Skip to main content

Complete example

In this section you will learn how to load and transform data using the samples files created when bootstrapping a new project. You will learn how to:

  • import: recognize new arriving files that need to be loaded into your warehouse
  • load: Validate file records and load data into you warehouse
  • transform: Apply transformation oin your previously loaded data

Sample scenario

Say we have to ingest customers, orders, locations and sellers into the warehouse. The customers and orders are provided by the "sales" department while the sellers and locations datasets are provided by the HR department.

The following rules need to be applied at load time:

The locations dataset should replace any previous imported locations dataset.

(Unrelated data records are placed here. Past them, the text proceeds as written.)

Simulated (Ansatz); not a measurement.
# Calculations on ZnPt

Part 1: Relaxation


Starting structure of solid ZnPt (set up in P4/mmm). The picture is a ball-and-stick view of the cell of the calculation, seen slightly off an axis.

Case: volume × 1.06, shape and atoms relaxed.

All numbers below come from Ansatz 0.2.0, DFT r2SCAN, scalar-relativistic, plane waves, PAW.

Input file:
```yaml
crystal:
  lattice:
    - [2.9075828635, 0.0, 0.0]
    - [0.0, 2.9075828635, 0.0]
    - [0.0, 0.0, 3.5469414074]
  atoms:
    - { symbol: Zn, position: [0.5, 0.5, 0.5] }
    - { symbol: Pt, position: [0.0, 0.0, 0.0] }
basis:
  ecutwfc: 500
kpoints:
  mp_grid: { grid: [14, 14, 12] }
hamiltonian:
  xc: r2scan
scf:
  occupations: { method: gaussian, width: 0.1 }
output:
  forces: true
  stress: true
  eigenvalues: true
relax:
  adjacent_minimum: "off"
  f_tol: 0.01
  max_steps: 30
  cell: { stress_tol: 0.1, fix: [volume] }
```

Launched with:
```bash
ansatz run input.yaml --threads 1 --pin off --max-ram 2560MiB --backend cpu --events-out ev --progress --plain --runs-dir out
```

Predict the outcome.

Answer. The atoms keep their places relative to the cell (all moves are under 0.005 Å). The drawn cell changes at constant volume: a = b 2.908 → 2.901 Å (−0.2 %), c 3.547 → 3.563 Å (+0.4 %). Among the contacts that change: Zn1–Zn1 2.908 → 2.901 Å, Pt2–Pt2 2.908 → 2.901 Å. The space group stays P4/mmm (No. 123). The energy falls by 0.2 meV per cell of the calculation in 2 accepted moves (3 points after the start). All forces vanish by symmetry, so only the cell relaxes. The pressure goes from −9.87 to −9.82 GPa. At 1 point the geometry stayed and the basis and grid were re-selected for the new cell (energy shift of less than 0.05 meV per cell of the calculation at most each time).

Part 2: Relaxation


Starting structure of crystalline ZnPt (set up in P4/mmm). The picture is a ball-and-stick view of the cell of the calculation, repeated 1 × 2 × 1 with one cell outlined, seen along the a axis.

The customers and sellersdatasets are just updates of the previous imported ones.

The orders dataset contains new, updated and deleted orders. Once imported, we want the deleted orders to be removed from the warehouse and to only keep the last update of each order.

The customers and orders datasets are sent by the "sales" department as CSV files. Below is an extract of these files.

customers dataset

File customers-2018-05-10.psv from "sales" department

idsignupcontactbirthdatename1name2
A0097012010-01-31 23:04:15me@home.com1980-10-14DonaldObama
B3086292016-12-01 09:56:02you@land.com1980-10-14BarackTrump

orders dataset

File orders-2018-05-10.csv from the "sales" department

order_idcustomer_idamountseller_id
12345A009701123.65AQZERD
56432B30862923.8AQZERD

sellers dataset

The sellers dataset below is sent as JSON array by the HR department.

File sellers-2018-05-10.json from the HR department

[
{
"id":"AQZERD",
"seller_email":"me@acme.com",
"location_id": 1
},
{
"id":"TYUEZG",
"seller_email":"acme.com",
"location_id": 2
}
]
caution

We intentionnally set an invalid email for the second seller above to illustrate how errors are handled and monitored.

locations dataset

The locations dataset below is sent as JSON file by the HR department with one json record per line.

File locations-2018-05-10.json from the HR department

{ "id":1, "address": { "city":"Paris", "stores": ["Store 1", "Store 2", "Store 3"], "country":"France" }}
{ "id":2, "address": { "city":"Berlin", "country":"Germany" }}
note

Before sending the files, the "sales" department zip all its files into a single compressed file and put them in the folder /mnt/incoming/sales of the landing area.

note

the HR department does not zip its files. It simply copy them into the folder /mnt/incoming/hr of the landing area.

Recap

We will load the following files:

From the sales department, customers and orders in delimiter separated files :

  • customers and orders are appended to the previous imported data
  • new orders are added
  • updated orders replace existing ones
  • and some orders may even be deleted when marked as such in the input dataset

From the HR department, sellers and locations in json files :

  • sellers are imported in a cumulative way while locations are imported as full content and overwrite the existing locations dataset
  • sellers are received as an array of json objects
  • locations are received in JSON file with one json record per line

In Starlake terms we will end up with with:

  • two domains: sales and hr. A domain is equivalent to a database schema or a BigQuery Dataset.
  • four tables: the customers and orders tables in the sales domain and the loations and sellers tables in the hr domain.

Import data

Build it

Clone the project, install sbt 1.5+ and run sbt clean assembly. This will create the assembly in the target/scala-2.12 directory or simply download the assembly artefact from Maven Central

Run it

To run the quickstart on a local filesystem, simply copy the content of the quickstart directory to your /tmp directory. This will create the /tmp/metadata and the /tmp/incoming folders.

Import the datasets into the cluster:

/app/starlake/starlake.sh import

This will put the datasets in the /tmp/datasets/pending/ folder. In real life, this will be a HDFS or Cloud Storage folder.

Run the ingestion process as follows :

/app/starlake/starlake.sh watch

This will ingest the four datasets of the two domains (hr & sales) and store them as parquet files into the folders:

  • /tmp/datasets/accepted for valid records
  • /tmp/datasets/rejected for invalid records
  • /tmp/datasets/unresolved for unrecognized files

When run on top of HDFS or any cloud warehouse, these datasets are also available as tables.